Some 50 Jewish soldiers and chaplains from all branches of the U.S. military, and their family members, turned out for the Feb. 8-9 military Shabbaton hosted by the Aleph Institute at The Shul of Bal Harbour in suburban Miami.

The Aleph Institute, a Chabad-Lubavitch program that provides Jewish soldiers with educational opportunities, on-base Shabbat and holiday programming and kosher food packages, organized the Shabbaton in order to allow soldiers stationed close to home and at far away bases to join their families for a spiritually uplifting weekend. According to organizers, though, the gathering was just as inspiring for The Shul's congregation.

The traditional Friday-night dinner took place in an ornately decorated outdoor tent, where military leaders and chaplains spoke about the importance of religious connections to America's Jewish service personnel.

"It really impacted me how devoted these Jewish servicemen and women are, both to their faith and to their country," said dinner guest Pnina Wuensch. "They stay true to themselves and our people, and express their gratitude for the freedom we know and cherish in the United States, by putting themselves in harm's way to protect our country."

In his keynote address, Army Maj. Shmuel Felzenberg, a rabbi and chaplain who came to the dinner with his wife and six children, spoke about the self-sacrifice that soldiers and their families make.

"When I left for Afghanistan, my youngest daughter was three," said Felzenberg. "When I came home three weeks ago, she was five."

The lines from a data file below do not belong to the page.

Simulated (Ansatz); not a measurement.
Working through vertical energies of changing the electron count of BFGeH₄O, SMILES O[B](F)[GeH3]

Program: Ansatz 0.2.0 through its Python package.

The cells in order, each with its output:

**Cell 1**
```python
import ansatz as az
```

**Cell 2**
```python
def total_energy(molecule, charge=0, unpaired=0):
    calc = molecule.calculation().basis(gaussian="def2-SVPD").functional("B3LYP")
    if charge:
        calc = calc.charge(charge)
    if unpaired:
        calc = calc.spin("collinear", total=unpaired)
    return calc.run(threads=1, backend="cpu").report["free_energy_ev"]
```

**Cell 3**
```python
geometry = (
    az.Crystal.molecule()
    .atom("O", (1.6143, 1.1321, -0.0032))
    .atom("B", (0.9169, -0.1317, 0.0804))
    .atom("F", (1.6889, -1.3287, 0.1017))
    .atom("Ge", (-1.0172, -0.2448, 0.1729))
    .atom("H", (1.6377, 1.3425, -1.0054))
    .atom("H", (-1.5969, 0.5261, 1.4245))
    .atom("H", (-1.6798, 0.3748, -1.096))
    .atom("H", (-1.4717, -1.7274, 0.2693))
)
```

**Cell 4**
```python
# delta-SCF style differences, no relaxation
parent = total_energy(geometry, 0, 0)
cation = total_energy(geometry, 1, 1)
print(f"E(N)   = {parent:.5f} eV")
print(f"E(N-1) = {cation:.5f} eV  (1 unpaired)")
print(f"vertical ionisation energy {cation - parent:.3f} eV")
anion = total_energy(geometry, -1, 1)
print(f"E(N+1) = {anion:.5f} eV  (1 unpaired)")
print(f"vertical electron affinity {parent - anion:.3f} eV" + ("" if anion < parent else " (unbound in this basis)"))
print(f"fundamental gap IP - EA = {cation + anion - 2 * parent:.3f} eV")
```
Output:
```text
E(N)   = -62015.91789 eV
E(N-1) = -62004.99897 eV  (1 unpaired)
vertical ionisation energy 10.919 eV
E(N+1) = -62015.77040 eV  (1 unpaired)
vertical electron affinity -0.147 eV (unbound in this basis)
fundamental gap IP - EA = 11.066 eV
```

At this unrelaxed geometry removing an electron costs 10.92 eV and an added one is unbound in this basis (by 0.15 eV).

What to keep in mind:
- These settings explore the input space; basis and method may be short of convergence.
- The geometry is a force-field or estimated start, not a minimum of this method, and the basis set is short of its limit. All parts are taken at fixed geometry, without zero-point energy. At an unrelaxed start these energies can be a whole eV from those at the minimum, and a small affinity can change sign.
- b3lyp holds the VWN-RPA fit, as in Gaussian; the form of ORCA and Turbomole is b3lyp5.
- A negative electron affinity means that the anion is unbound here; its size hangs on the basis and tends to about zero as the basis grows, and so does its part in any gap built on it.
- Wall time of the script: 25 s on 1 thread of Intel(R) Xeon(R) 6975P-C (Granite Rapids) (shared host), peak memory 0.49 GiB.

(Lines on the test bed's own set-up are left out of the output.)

Felzenberg contrasted feelings of victory and pain at, on the one hand, reading the Scroll of Esther during a Purim celebration inside one of former Iraqi president Saddam Hussein's palaces, and, on the other, witnessing the extreme poverty of Afghanistan's citizens.

For The Shul community, it was an eye-opener in many respects.

"I never knew that army chaplains actually go out with the battalions on a mission," said Vivian Perez. "I thought they stayed in a safe place at the base. It was a real revelation to learn that they also form part of the military on the front lines."

Help on the Front Lines

Rabbi Aaron Lipskar, left, executive director of the Aleph Institute, joins Maj. Gen. Sidney Shachnow, Maj. Gen. Ronald Silverman and Rabbi Sanford Dresin, director of Aleph’s military programs.
Rabbi Aaron Lipskar, left, executive director of the Aleph Institute, joins Maj. Gen. Sidney Shachnow, Maj. Gen. Ronald Silverman and Rabbi Sanford Dresin, director of Aleph’s military programs.
Shabbat morning saw seven service personnel – Chaplain Kevis S. Bemel, stationed in Okinawa, Japan; Rabbi Chaplain Menashe Miller from Fort Dix, N.J.; Chaplain Mordechai Schwab from Camp Le Jeune, N.C.; Chaplain Henri Soussan from Leeds, England; Chaplain Chesky Tennenbaum, the first Chasidic rabbi to join Maryland's State Defense Force; Maj. Gen. Sidney Shachnow and Maj. Gen. Ronald Silverman – take positions in the center of the synagogue after being called up to the Torah. Each one then gave a Torah-inspired speech.

"The information and inspiration that the chaplains brought out in their [sermons] highlighted how important their work is around the world," said Chana Tibor, who with her husband, Rabbi Yehoshua Tibor, works on outreach projects for The Shul. "Their knowledge and dedication must be a tremendous encouragement and support to the Jewish soldiers at their units."

Shachnow, whose entire family perished in the Holocaust, reflected on his life as a child, first as a survivor of the ghetto-turned-concentration camp in Kovno, Lithuania, then as an immigrant in the 1950s United States. Continuing his biography, he said he spent 32 years in the special forces following his enlistment.

The general saw irony at first being liberated by the Russian army, and then returning to Europe as commander of the famed Berlin Brigade and its mission protecting West Germany from the Russian Army.

"This forum that the Aleph Institute is providing is extremely important," he said. "You are giving the Jewish military community a strong voice."

During a lavish Shabbat lunch, Col. Jacob Goldstein, a Chabad-Lubavitch rabbi and chaplain who joined the armed forces 30 years ago, spoke about the importance of the Aleph Institute's work.

"When we send an e-mail asking for matzah, we know that you take us seriously," he stated. "Soldiers might be going to the front lines and need to take it with them. We don't know who will return safely, and who won't."

Sgt. Moshe Lans explained how military procedures can make it difficult for Jewish soldiers to get the items they need for Shabbat and the Jewish holidays.

"There's a lot of paperwork, a lot of red tape," he said. "The Aleph Institute changed all that. One e-mail with a request for grape juice or even tefillin, and we know the package is on its way the very same day. We can rely on it every time, and there are no words to describe what that means to us."

After morning prayers the next day, the visitors took part in the Aleph Institute's first-ever military chaplaincy training conference. Rabbi Sholom D. Lipskar, founder of the institute and director of The Shul, opened the conference with a session on Judaism's moral and ethical perspectives on terrorism and war.